How can I tell when the 3D printer has finished a job, without going
down to the cave where it lives and checking it?
I'm using an Ultimaker 2+, which does not have a direct Internet
connection. I regard this as a selling point - it means that the only
digital interaction it has with the outside world is when I stick the
SD card in the front and tell it to print something, so I don't have
to worry about a compromised IP stack. But that also means I can't log
into the thing and see how it's going.
OK, it does have a USB socket, so I could just plug in a machine
running octoprint. And I probably will eventually. But this was the
quick and dirty approach.
First, I wanted a proper camera looking over the print bed, and (one
3D-printed plastic clip later) that's what I have. The other end of
its USB cable goes into a computer that sits next to the machine. This
is mostly so that I can see if the print process has gone wrong, for
example a layer that's not sticking to the previous one and instead is
turning into "clown hair"; that happened a few times when I was
getting the hang of the printer.
So I have video of the thing; actually it takes one shot per minute,
on a cron job, since that's fast enough for my purposes. Could I do
some sort of image analysis to find out when a print is complete?
Or... hang on a minute, when the print bed drops at the end of the
process, the camera can see out of the front opening of the machine,
which I've covered with cardboard in the current slightly chilly
weather. So I can actually control what the camera sees at that point.

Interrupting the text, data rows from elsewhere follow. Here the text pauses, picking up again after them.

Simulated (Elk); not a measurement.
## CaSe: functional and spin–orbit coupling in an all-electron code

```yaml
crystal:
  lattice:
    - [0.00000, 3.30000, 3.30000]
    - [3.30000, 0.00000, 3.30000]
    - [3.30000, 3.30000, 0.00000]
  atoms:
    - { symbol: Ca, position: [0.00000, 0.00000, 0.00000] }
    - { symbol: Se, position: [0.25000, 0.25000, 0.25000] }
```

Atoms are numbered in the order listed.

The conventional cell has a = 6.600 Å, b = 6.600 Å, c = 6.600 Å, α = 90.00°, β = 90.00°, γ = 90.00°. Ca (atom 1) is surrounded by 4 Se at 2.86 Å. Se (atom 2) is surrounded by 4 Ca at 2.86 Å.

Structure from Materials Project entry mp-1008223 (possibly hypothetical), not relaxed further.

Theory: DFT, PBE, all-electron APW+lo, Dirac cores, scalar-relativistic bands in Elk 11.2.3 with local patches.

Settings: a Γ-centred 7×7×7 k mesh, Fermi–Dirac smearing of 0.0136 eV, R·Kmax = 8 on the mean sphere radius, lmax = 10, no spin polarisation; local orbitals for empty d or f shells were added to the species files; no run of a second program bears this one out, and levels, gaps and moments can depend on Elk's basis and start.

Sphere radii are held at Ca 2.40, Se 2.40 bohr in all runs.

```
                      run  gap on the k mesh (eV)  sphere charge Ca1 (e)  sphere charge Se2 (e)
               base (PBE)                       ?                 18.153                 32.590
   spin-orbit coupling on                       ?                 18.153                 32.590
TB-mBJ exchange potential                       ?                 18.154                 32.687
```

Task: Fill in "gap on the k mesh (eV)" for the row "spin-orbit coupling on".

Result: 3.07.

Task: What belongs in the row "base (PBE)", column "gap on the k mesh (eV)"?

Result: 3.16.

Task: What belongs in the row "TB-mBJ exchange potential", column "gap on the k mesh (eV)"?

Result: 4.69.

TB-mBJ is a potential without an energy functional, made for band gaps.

Just throw the captured images at the zbar library, and when analysis
of the latest image reports the right QR-code, the print is complete!
At that point the cron job sends a notification via SIP TEXT to my
VoIP handset, as well as popping up a message via Jabber on whatever
desktop or laptop I'm using at the time. Yes, yes, the octoprint thing
will happen eventually, but this is pleasingly Heath Robinson.